That moment when you cut into a light fluffy poached egg, and the creamy yolk spills over layers of toast, smoked ham and avocado, has to be one of my favourites. But how oh how to guarantee that perfect creamy oozy egg? I was delighted to see that Felicity Cloake on the Guardian food blog, had taken it upon herself to really explore all techniques which you can see here.
I decided to try her most recommended technique, the ‘Vortex’ method and was delighted. It not only works perfectly but produces a super professional and pretty tear drop result. My only modification is that I used a small wok for the water as it gives the perfect depth of water and creates a deeper vortex for the egg to poach in. For Sacha and I there was a 3 minute wait between eggs, which was hardly a wait at all, and the first egg was still warm and perfect.
The perfect poached egg
1 large fresh egg
1 drop vinegar
1. Half fill a medium saucepan, (I tried a wok which was fantastic), with water and bring to the boil.

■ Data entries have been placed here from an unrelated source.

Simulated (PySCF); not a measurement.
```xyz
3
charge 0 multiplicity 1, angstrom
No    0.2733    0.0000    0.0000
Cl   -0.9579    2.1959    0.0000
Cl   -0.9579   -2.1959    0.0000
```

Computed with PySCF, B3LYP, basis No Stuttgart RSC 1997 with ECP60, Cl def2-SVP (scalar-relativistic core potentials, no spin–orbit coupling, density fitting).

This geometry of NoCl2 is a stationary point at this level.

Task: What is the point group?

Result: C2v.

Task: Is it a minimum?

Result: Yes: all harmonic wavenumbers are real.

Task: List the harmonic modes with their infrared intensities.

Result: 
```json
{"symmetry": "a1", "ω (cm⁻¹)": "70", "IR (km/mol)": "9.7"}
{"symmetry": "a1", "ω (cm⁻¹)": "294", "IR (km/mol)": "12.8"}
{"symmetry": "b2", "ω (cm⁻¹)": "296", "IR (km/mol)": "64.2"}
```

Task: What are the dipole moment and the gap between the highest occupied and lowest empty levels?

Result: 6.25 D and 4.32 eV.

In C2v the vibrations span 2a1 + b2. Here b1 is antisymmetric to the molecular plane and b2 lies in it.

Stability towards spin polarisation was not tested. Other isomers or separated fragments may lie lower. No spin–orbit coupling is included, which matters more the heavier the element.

2. Meanwhile, crack the egg into a small ramekin and add a drop of vinegar.
3. Stir the boiling water vigorously with a balloon whisk until you have a whirlpool then immediately slip the egg into the centre, lowering the ramekin a couple of centimetres into the water.
4. Turn the heat down low, and cook for three minutes – use a timer to prevent overcooking. This is important as I have no sense of timing.